It was some time before Dawson found more pieces of skull. He was now in a quandary: were they part of the same skull? He took what he had found to his friend Samuel Allinson Woodhead, the [170] principal of the Agricultural College in Uckfield, and county analyst. This was an old connexion: they had presented a paper to the British Association in 1899 and had worked in the natural gas find at Heathfield.

Woodhead tested the pieces, and found their composition was the same. (These tests are referred to in the original report.) More than that, there is evidence that it was Woodhead who suggested to Dawson that the pieces might be 'hardened' by being soaked in potassium dichromate. This, at that date, was a reasonable suggestion, for this chemical was used by chemists, photographers, and pathologists for the hardening of specimens and negatives. It had, however, the effect of altering the colour of the pieces.

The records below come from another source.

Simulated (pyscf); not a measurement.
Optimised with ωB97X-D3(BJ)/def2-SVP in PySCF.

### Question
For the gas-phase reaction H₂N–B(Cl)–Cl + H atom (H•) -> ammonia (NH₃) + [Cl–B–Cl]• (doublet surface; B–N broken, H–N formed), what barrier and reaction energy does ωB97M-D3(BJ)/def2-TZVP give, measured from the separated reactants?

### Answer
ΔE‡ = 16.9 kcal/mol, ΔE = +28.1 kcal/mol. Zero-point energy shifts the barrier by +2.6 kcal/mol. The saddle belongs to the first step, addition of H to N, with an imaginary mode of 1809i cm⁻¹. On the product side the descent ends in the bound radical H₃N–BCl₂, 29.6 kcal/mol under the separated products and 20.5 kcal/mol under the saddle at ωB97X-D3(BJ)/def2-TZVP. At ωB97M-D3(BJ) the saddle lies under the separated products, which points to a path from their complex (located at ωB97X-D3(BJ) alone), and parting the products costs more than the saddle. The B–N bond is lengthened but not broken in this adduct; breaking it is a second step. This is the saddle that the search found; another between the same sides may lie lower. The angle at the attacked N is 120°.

The date was now December 1911. Many of Dawson's friends knew about the find–there were jokes about his Crippen-like activities in the cellar of Castle Lodge! (The horrid discoveries in the house at Hill Drop Crescent had been the sensation of 1910.)

There was as yet nothing special about the find. But when Dawson saw a cast of the jaw from Mauer (probably in the Royal College of Surgeons), he was struck by the possible connexion between that massive mandible and the peculiar thickness of the skull he had found. This was the suggestion that he put to Dr Arthur Smith Woodward when he brought the pieces up to London to show him in 1912.

It was not until later in the summer that Dawson and Woodward managed to explore the site together. That summer they uncovered more pieces of the skull, and, of greater interest, a mandible. This was not (as they might have predicted on the analogy with Mauer) a heavy specimen but a fragmented gracile jawbone. It was a dark colour, the same as the 'hardened' pieces. The skull, as we have seen, was a genuine find. The Piltdown Hoax began with the discovery of the jawhone.

Smith Woodward was now convinced of the significance of the find. It was his reconstruction (which Dawson had nothing to do with) which actually created Piltdown Man as an idea. And, preceded by a wave of gossip and rumour, the great discovery was announced to the Geological Society in December 1912.

There is no room here for a full account of the controversy that followed. It is enough to say that though popularly acclaimed, the Piltdown Man was viewed with deep suspicion in France, Germany, and America. Even at home there were critics, and in the closets of the scientific establishment, disbelieving sceptics. But such was Smith Woodward's eminence that the domestic doubters stayed silent. The lone exception was Professor Waterston of King's College London: foreign critics could be ignored.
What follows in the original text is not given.